So that was that. One pill a day and my mind would right itself, find a healthier rhythm and allow me to move forward.
Part 2: Now for the body
While the mind is without doubt the priority, I do consider myself a cyclist, after all, and cyclists generally require their bodies to conduct their orchestra.
Those who know me well will know that I've forever struggled with long-distance form on the bike. My neck always gives way, however spritely the rest of me feels, making anything remotely long distance somewhat of a slog at best and at worst, darn right miserable.
This somewhat distracts from the love of cycling, as while I see my friends and peers pushing themselves further and further and my social media amigos completing all manner of inspirational feats in an endless number of beautiful locations, seemingly without grief, whereas I find myself struggling to finish 100 miles. Unfair.
So to be clear, I've whinged about this for years. To anyone that would listen. Not to mention anyone that isn't listening, for that matter. I've seen bike fitters, I've done yoga, I've worked on my core (albeit not rigorously), osteopaths, physios and all the rest. Nothing has worked.
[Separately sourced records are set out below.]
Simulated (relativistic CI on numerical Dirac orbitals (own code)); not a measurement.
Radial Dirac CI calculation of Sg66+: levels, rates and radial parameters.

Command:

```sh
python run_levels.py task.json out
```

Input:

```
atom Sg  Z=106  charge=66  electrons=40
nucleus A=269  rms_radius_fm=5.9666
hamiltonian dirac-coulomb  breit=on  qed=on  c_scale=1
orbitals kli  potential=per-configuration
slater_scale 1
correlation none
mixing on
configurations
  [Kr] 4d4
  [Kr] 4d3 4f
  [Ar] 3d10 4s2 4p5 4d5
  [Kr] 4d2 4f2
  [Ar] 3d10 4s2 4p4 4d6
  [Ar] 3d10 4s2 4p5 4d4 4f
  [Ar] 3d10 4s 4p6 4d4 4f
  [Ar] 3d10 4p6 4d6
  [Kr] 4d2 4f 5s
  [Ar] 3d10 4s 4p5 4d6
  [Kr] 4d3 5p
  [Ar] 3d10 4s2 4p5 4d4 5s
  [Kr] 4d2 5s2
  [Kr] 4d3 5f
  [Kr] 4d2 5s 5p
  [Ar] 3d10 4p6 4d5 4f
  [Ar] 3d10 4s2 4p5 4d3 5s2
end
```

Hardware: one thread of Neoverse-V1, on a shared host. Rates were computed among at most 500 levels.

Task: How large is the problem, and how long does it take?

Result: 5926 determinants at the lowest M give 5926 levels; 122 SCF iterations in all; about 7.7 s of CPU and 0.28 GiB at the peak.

This year, I'm determined to fix this. I've been back to the physio, cycling-specific this time so that they might understand the various relatively niche struggles of riders. In fact, the chap I saw currently trains Team GB Paralympians, so knows a thing or two about unique physiology. So now I have some exercises, exercises I'm yet to actually do (obvs) but with complete intention.
Next, the elephant in the room that all cyclists try their best to avoid unless your name is Chris Hoy or Wout Van Aert. Strength training.
Until now, my lack of an arse (I don't mean in the anatomical sense, but rather the shape) has been a running joke between me and my wife. While the fact that I struggle to fill jeans is somewhat comical, it is also the very real embodiment of the weakness of my posterior chain (The muscles that make up the back of the body) hence is it really any wonder that I get neck pain?
Anyway, without digging into the somewhat boring ins and outs of my strength routine, my aim is to strengthen my body so as to unlock the potential of my cycling journey. Interestingly, for the first time in that journey, I feel unequivocably determined to finally solve the problem that has plagued for me the last 15 years. Can I get a hoo-rah?
So what am I building up to then?
It's not a secret that I'm in that time of life when life tends to change somewhat. There is always the chance that my family might grow and with that chance, comes the imminent and inevitable reality that I might soon have to make decisions that not only affect me and my wife, but a child that does not yet exist and hence, time is ticking to harness that rich and valuable selfishness.
To put it simply, next year might be my last opportunity to tick off some of my cycling bucket list and I fully intend to make the most of it.